Use case

A trail your DPO can actually hand to an auditor

Recalled is hosted in the EU, encrypted at rest, and exposes a one-call anonymization endpoint for Article 17. Ship a GDPR-ready audit trail without building your own data protection layer.

The problem

GDPR asks you to keep records of processing (Article 30) and to erase a user's personal data on request (Article 17). Rolling your own audit log means you also need to solve data residency, encryption at rest, retention policies, and the surgical removal of one actor from a hash-chained trail. None of that is your core product.

The Recalled way

Recalled runs in the EU only, encrypts at rest with AES-256, and lets you delete all events of a given actor with a single API call, without breaking the integrity of the rest of the trail. We act as a data processor, and a standard DPA is accepted at signup. Retention is configurable per plan so you do not keep data longer than your own policy allows.

Handle an erasure request
// When a user exercises their right to erasure:
await recalled.actors.delete(userId);
// All events for this actor are anonymized
// in place. The rest of the audit trail
// stays intact for your other users.

Why GDPR teams pick Recalled

  • EU-only hosting

    All data stored exclusively inside the European Union. No transfer outside the EU by default.
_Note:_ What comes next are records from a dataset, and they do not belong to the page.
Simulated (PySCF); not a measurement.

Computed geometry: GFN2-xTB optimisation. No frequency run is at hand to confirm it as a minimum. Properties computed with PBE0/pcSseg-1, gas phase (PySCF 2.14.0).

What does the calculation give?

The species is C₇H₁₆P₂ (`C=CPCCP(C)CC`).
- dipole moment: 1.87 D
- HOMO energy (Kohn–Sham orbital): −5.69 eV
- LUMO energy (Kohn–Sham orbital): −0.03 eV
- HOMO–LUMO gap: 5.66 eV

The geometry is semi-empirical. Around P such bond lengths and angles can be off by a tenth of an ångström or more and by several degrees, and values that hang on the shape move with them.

  • AES-256 at rest, TLS 1.3 in transit

    Encryption is not an option, it is the default. API keys are SHA-256 hashed before storage.

  • One-call erasure

    DELETE /v1/actors/:id anonymizes every event of that actor in place, the rest of the trail stays intact.

  • DPA at signup

    Standard Data Processing Agreement accepted when you create your account. Nothing to chase down with the legal team.